How to Make Wood Wicks for Candles

Wooden wicks are easy to light, are known for their natural burning quality, versatility with different types of wax and the crackling campfire glow they emit when lit. Best of all, they're not difficult to make and can save you money in the craft store -- that's more money for wax and other supplies.

Make your own wood wicks instead of purchasing them. (Image: Image by Tim & Mary Vidra)

Things You'll Need

For Wicks: Balsa wood sticks, 1/4 by 1/16 by 32 inches Scissors Olive oil Flat dish Paper towel Wood wick tabs

Tip: Both hard and soft woods can be used to make wood wicks. Balsa wood sticks are long, lightweight wooden craft sticks that can be found at most hobby stores. They are budget-friendly and come in several different sizes, which can all be made into wood wicks using this method.

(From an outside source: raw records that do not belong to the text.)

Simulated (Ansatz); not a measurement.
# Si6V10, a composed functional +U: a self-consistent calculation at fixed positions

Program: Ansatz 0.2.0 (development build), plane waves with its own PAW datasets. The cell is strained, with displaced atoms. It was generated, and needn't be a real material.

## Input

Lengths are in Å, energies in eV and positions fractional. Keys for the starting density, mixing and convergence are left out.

For Candles: Glass jars Wax adhesive Paraffin, soy or beeswax Spouted glass or metal container Heat-safe gloves, pot holder or oven mitt Large bowl * Tongs

Step : Cut the Balsa Wood

Use scissors or a wick trimmer to cut the wood to size. (Image: Image by Tim & Mary Vidra)

To make these wood wicks, snip the balsa wood stick to your desired wick size. If making the wicks for a specific candle project, cut the wood about 1 inch above your glass candle jar.

Step 1: Soak and Coat the Wood

Soak in clean olive oil for cleaner burning. (Image: Image by Tim & Mary Vidra)

Soak the wood pieces in olive oil for 20 minutes, then remove them and wipe clean with a paper towel. The olive oil coats and soaks into the wood, which will help supplement the burning quality when the candle is lit.

Step 2: Place Wood in Wick Tabs

Wick tabs and clips can be found at most craft stores or online. (Image: Image by Tim & Mary Vidra)

Push the oil-treated wood pieces into wick tabs, and they're ready for use in your next candle-making project.

Step 3: Adhere Tabs to Bottom of the Jars

Center the wick in the jar. (Image: Image by Tim & Mary Vidra)

Using wax adhesive, press the wick tab onto the bottom center of the glass jar. The adhesive will help keep the wick centered after the wax is poured.

Tip: Mason jars, jelly jars and baby food jars all make recyclable options for candle-making.

Step 4: Cut Wax for Melting

Wax melts quicker when cut into smaller pieces. (Image: Image by Tim & Mary Vidra)

Cut blocks of wax into pieces, placing into a spouted glass or metal container. Keeping food safety in mind, use a container specifically for candle-making or craft projects; a heat-resistant glass liquid measuring cup works well, so long as it isn't a part of your kitchen tools.

Step 5: Heat and Melt Wax

Use a hot plate or double boiler to heat up the wax. (Image: Image by Tim & Mary Vidra)

Heat the wax over a medium-high heat source, such as on a hot plate or in a double boiler, until completely melted to a clear liquid. Do not to touch the hot glass. Add a few drops of your favorite candle fragrance oil at this stage, if you like.

Step 6: Warm the Jars

Warm the glass jars just prior to pouring in the liquid wax; doing so will help prevent jump lines in the finished candle. To warm them, cover them in a sink or bowl with hot water and remove with tongs when ready to pour wax. Dry their insides completely before putting wax in them.

Step 7: Pour Wax Into Jars

Warming the jars beforehand will help prevent jump lines in the finished candle. (Image: Image by Tim & Mary Vidra)

Wearing heat-safe gloves, a hot pad or oven mitt, slowly pour the hot liquid wax into the center of the jar, coating the wooden wick and filling the jar to the base of the rim. Allow the wax to completely cool and harden.

Step 8: Trim Wicks

Don't trim too close to the wax. (Image: Image by Tim & Mary Vidra)

When cool, trim the wooden wick to 1/3 inch above the wax, and they're ready for use.

Tip: Trimming the wicks too close to the wax will make the candle difficult to light.

Step 9: Light Candle

Listen for the slight crackle these wooden wicks will emit when burning. (Image: Image by Tim & Mary Vidra)

Light the wooden wicks. Always keep a burning candle within sight, and use caution when handling the glass containers after a candle has been burning.

Candles make good gifting options and can be made ahead of time to keep on hand for any last-minute gift needs.